Scientists observed detailed images of the planet between the years 1994 and 2022
All of Neptune's clouds have disappeared, astronomers announced this unexpected update on Thursday, August 17. For the first time in three decades, Neptune is almost completely cloud-free.
Scientists observed detailed images of the planet between the years 1994 and 2022, they noticed a strange pattern beginning in 2019. Around the planet's mid-latitudes, cloud coverage seemed to start fading. Eventually, all evidence of clouds totally vanished, Space.com reported.
Since 2019, scientists saw only one patch of wispy white drifting around the planet's south pole.
"I was surprised by how quickly clouds disappeared on Neptune," Imke de Pater, an emeritus professor of astronomy at the University of California, Berkeley and senior author of a study on the findings, said in a statement. "We essentially saw cloud activity drop within a few months."
The scientists decided to dig deeper. To monitor the evolution of Neptune's appearance, Chavez and her team analyzed Keck Observatory images taken from 2002 to 2022, the Hubble Space Telescope archival observations beginning in 1994, and data from the Lick Observatory in California from 2018 to 2019. They explained that Neptune's clouds are inextricably linked with the way our sun behaves during its 11-year-long activity cycle.
The scientist said that the pattern somewhat matches up with the sun's 11-year cycle of activity, albeit with a two-year lag between the sun's extremes and Neptune's. It seems that when the sun is most active, more clouds begin to form on Neptune, and when it is least active, Neptune's clouds dissipate, a New Scientist report said.
According to NASA's release, when it's stormy weather on the Sun, more intense ultraviolet (UV) radiation floods the solar system. The team found that two years after the solar cycle's peak, an increasing number of clouds appear on Neptune. The team further found a positive correlation between the number of clouds and the ice giant's brightness from the sunlight reflecting off it.

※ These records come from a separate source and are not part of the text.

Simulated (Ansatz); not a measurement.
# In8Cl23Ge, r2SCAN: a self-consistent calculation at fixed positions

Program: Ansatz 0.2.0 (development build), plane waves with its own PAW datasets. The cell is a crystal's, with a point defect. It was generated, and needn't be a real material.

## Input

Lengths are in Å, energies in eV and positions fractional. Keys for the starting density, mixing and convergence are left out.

"These remarkable data give us the strongest evidence yet that Neptune's cloud cover correlates with the Sun's cycle," said de Pater. "Our findings support the theory that the Sun's UV rays, when strong enough, maybe triggering a photochemical reaction that produces Neptune's clouds."
Scientists discovered the connection between the solar cycle and Neptune's cloudy weather pattern by looking at 2.5 cycles of cloud activity recorded over the 29-year span of Neptunian observations. During this time, the planet's reflectivity increased in 2002 and then dimmed in 2007. Neptune became bright again in 2015, then darkened in 2020 to the lowest level ever observed, which is when most of the clouds went away.
The changes in Neptune's brightness caused by the Sun appear to go up and down relatively in sync with the coming and going of clouds on the planet. However, there is a two-year time lag between the peak of the solar cycle and the abundance of clouds seen on Neptune. The chemical changes are caused by photochemistry, which happens high in Neptune's upper atmosphere and takes time to form clouds.
"It's fascinating to be able to use telescopes on Earth to study the climate of a world more than 2.5 billion miles away from us," said Carlos Alvarez, staff astronomer at Keck Observatory and co-author of the study. "Advances in technology and observations have enabled us to constrain Neptune's atmospheric models, which are key to understanding the correlation between the ice giant's climate and the solar cycle."
However, more work is necessary. For example, while an increase in UV sunlight could produce more clouds and haze, it could also darken them, thereby reducing Neptune's overall brightness. Storms on Neptune rising up from the deep atmosphere affect the cloud cover, but are not related to photochemically produced clouds, and hence may complicate correlation studies with the solar cycle. Continued observations of Neptune are also needed to see how long the current near-absence of clouds will last.
The research team continues to track Neptune's cloud activity. "We have seen more clouds in the most recent Keck images that were taken during the same time NASA's James Webb Space Telescope observed the planet; these clouds were in particular seen at northern latitudes and at high altitudes, as expected from the observed increase in the solar UV flux over the past approximately 2 years," said de Pater.
The combined data from Hubble, the Webb Space Telescope, Keck Observatory, and the Lick Observatory will enable further investigations into the physics and chemistry that lead to Neptune's dynamic appearance, which in turn may help deepen astronomers' understanding not only of Neptune but also of exoplanets since many of the planets beyond our solar system are thought to have Neptune-like qualities, NASA said.
The findings are published in the journal Icarus.